Book lovers of Potato

Learning is important at Potato. Each studio has its own library and Potatoes can request new books of their choice, on any subject they like. In celebration of Book Lovers Day, some of our Potatoes have reviewed the books that have influenced them in life and work…

The book that helped change the way I approach problems — Laxmi Kerai, Coach. London.

You Are Not So Smart by David McRaney

Apparently, the ‘best’ book to read on understanding cognitive biases and decision making is Daniel Kahneman’s Thinking fast and slow. It’s the book everyone cites as the must read book in Psychology. I must admit, I ride the wave and find myself nodding and smiling when people reference it. And boy, does this book get referenced a lot in and out of work! In truth, I’ve tried to read it a few times and always found that it needed either intense concentration or was written too academically for my liking. That’s not to say the theories which emerged from the book are irrelevant. The book just hasn’t rocked my world (yet).

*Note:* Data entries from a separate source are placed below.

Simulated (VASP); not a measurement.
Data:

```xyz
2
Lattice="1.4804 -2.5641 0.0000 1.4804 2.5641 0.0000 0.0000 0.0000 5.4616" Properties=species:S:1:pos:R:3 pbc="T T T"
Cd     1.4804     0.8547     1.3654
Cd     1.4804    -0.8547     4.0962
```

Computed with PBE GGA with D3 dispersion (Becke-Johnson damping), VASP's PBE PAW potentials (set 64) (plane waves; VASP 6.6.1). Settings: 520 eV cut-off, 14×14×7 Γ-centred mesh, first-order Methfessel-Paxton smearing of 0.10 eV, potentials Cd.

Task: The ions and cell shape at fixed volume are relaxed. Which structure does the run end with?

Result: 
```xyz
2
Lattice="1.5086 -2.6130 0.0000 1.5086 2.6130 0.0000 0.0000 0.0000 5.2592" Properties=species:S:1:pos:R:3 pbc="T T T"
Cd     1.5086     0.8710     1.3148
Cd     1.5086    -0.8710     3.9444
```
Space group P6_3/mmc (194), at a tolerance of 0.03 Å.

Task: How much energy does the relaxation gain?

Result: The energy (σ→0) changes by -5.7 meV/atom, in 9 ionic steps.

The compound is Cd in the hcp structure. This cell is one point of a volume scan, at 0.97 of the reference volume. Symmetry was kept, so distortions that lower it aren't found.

The book which really helped change the way I approach problems was You Are Not So Smart by David McRaney. This book is a crash course introduction in the world of cognitive biases and is written in a digestible manner. It makes for an excellent primer before you attempt Kahneman’s book. You Are Not So Smart takes 48 basic assumptions of how we as humans consider ourselves to be ‘rational’ beings and breaks the biases down through introducing relevant studies and examples of how we are, well, not so smart. The book follows a simple misconception vs truth breakdown. For example, priming is a concept where the misconception is that you’re aware of how you’re being influenced and how it impacts your behaviour. In reality, humans are unaware of the constant nudging we receive from the unconscious mind, McRaney explains. The author also has a great podcast series if you want to delve deeper into the various cognitive biases.

Maybe this blog post has primed you to finally read Kahneman’s Thinking fast and slow and/or McRaney’s You are not so smart. Either way, I hope it’s got you thinking more about your behaviours and internal biases.

The book that made me think differently about the way I think: Charlie Harding, UX Designer. Bristol.

Thinking, fast and slow by Daniel Kahneman

We like to think of ourselves as a pretty smart bunch, the human species. As we march assuredly through life, we pride ourselves on being able to make informed decisions about nearly everything. We summon the facts, swerve lazy thinking and guard against prejudice. We congratulate ourselves every day for being largely rational, engaged human beings. Daniel Kahneman — if he wasn’t such a nice guy — would scoff in the face of such smugness. His book ‘Thinking, Fast and Slow’ is part warning, part celebration of the beautifully suggestible nature of the human mind.

He posits human cognition comprises of essentially two systems: the first ticks over in the background, making decisions for us based on everything we’ve come to learn about the world. It’s reliable and requires little energy but is fundamentally flawed: because it largely relies upon experiences as a means to make decisions, it often overlooks singular details that can make all the difference. It’s this part of our minds that makes us susceptible to psychological phenomenon like ‘anchoring’, ‘framing’ and the ‘sunk-cost fallacy’.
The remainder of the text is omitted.